While the authorities failed to protect them

I’ve written about the grooming gangs many times over the years. It’s a very large and very horrible subject.

Today in the Telegraph:

How the grooming gangs scandal was covered up

Safeguarding minister Jess Phillips’ decision to block a public inquiry into the Oldham grooming gangs seems, from the outside, to be almost inexplicable. Children were raped and abused by gangs of men while the authorities failed to protect them.

A review of the abuse in Oldham was released in 2022, but its terms of reference only stretched from 2011-2014. Survivors from the town said that they wanted a government-led inquiry to cover a longer period, and catch what the previous review had missed. In Jess Phillips’s letter to the council, revealed by GB News, she said she understood the strength of feeling in the town, but thought it best for another local review to take place.

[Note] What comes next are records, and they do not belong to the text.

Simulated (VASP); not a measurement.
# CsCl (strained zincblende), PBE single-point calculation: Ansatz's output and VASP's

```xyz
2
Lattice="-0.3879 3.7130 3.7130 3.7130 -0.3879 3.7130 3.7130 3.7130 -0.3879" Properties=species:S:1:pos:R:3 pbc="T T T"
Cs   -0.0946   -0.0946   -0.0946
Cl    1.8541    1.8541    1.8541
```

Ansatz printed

I take it “local review” means smaller review with smaller audience that will draw less attention and create less of a fuss. Well why do that? Why not draw more attention and more of a fuss? (This is apparently why Musk is weighing in. I still think he’s the wrong guy to do any weighing in, for a lot of reasons.)

Across the country, in towns and in cities, on our streets and in the state institutions designed to protect the most vulnerable members of our society, authorities deliberately turned a blind eye to horrific abuse of largely white children by gangs of men predominantly of Pakistani heritage.

Over time, details have come to light about abuse in Rotherham, in Telford, in Rochdale and in dozens of other places. But with the stories released in dribs and drabs, and the details so horrific as to be almost unreadable, the full scale of the scandal has still to reach the public.

Those dribs and drabs are why I’ve written about it so many times. I guess dribs and drabs can be shrugged off as local aberrations.

The Telford Inquiry found particularly brutal threats. When one victim aged 12 told her mother, and the mother called the police, “there was about six or seven Asian men who came to my house. They threatened my mum saying they’ll petrol bomb my house if we don’t drop the charges.”

Yet in a pattern that would repeat itself, Telford’s authorities looked the other way. When an independent review was finally published in 2022, it found police officers described parts of the town as a “no-go area”, while witnesses set out multiple allegations of police corruption and favouritism towards the Pakistani community. Regardless of the reason, the inquiry found that “there was a nervousness about race… bordering on a reluctance to investigate crimes committed by what was described as the ‘Asian’ community”.

Sigh. This is one reason I keep pointing out the relentless tedious touchy-feely use of “communniny” to bully everyone into blind obedience. It’s such a cuddly word – but not all “communities” are cuddly. The Nazi community was a bit rough, the Ku Klux Klan community was brusque, the rapist community is a nuisance to women and girls. If you call it the “Asian community” you’re implying that all this rape is a gemütlich family affair, a little horsing around among friends.

And above all, there was the concern over community relations: senior council staff were terrified that the abuse of children “had the potential to start a ‘race riot’”.

So a few more children thrown into the fire every week to keep the dragon pacified.

Even now, discussing primarily Pakistani-heritage grooming gangs as primarily Pakistani-heritage grooming gangs causes problems; IPSO waded in to censure Home Secretary Suella Braverman for this claim last year, citing deeply flawed Home Office research in its ruling. Yet if we can’t be honest about the problems we’re facing, we won’t be able to address them.

In the words of Guy Dampier, a researcher at The Legatum Institute think tank: “The rape gangs scandal was a product of multiculturalism, which in practice meant the authorities turning a blind eye because victims were mostly white and their abusers largely ethnically Pakistani.”

It’s not evil to want to avoid being racist. It’s not evil to worry about prosecuting underdogs. On the other hand it’s pretty clueless to see men as underdogs and the young girls they rape as overdogs.

As shadow justice minister Robert Jenrick recently wrote in these pages, “a national inquiry is just the start: we need justice for the victims”. In his words, “this appalling scandal continues today because perpetrators still walk free and the officials who covered it up have been let off. The individuals who turned a blind eye to these crimes – and fed the most vulnerable women to the wolves – should be in jail.”